South Korea has proposed holding military talks with the North, after weeks of heightened tension following Pyongyang's long range missile test.
If they were to go ahead, they would be the first high-level talks since 2015.
A senior official said talks should aim to stop "all hostile activities that raise military tension" at the fortified border between the Koreas.
South Korea's President Moon Jae-in has long signalled his intention to drive closer engagement with the North.
In a recent speech in Berlin, he said dialogue with the North was more pressing than ever and called for a peace treaty to be signed and said such dialogue was crucial for those who seek the end of Pyongyang's nuclear weapons programme.
However, the North's frequent missile tests, including the most recent one of an inter-continental ballistic missile, are in consistent violation of UN resolutions and has only served to alarm its neighbours and the US.
South Korea's Vice Defence Minister Suh Choo-suk told a media briefing that talks could be held at Tongilgak, a North Korean building in the Panmunjom compound in the demilitarized zone between the two countries, which was used to host previous talks.
He proposed that the talks be held on 21 July, and said: "We expect a positive response from the North."

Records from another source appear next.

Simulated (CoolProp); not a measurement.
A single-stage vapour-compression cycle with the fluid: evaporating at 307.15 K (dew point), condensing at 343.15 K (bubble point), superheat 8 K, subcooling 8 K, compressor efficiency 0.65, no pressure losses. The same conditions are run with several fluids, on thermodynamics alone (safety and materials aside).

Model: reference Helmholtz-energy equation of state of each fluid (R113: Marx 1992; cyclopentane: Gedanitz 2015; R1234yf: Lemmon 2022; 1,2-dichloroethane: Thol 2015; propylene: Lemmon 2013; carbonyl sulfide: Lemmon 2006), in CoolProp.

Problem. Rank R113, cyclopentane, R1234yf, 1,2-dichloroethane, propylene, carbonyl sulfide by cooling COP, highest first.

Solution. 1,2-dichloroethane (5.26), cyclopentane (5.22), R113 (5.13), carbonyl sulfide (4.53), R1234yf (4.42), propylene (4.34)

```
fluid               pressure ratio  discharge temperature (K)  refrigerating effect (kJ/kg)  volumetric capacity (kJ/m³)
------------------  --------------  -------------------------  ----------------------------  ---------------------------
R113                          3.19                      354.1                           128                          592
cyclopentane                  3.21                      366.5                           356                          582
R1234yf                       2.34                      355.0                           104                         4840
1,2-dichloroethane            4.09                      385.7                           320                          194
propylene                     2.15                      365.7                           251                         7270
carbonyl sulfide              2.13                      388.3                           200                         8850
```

The BBC's Barbara Plett in Seoul said the ultimate aim of these talks would be to end the military confrontation that has dominated relations between the two Koreas for decades, but would possibly begin with confidence-building measures such as ending the infamous loudspeaker propaganda broadcasts along the border.
The Red Cross and the government have also proposed a separate meeting, aimed at discussing how to hold reunions of families separated by the Korean War, which ended in 1953.
But analysts say these could be highly fraught with Pyongyang still angry at the South's unwillingness to repatriate high profile defectors.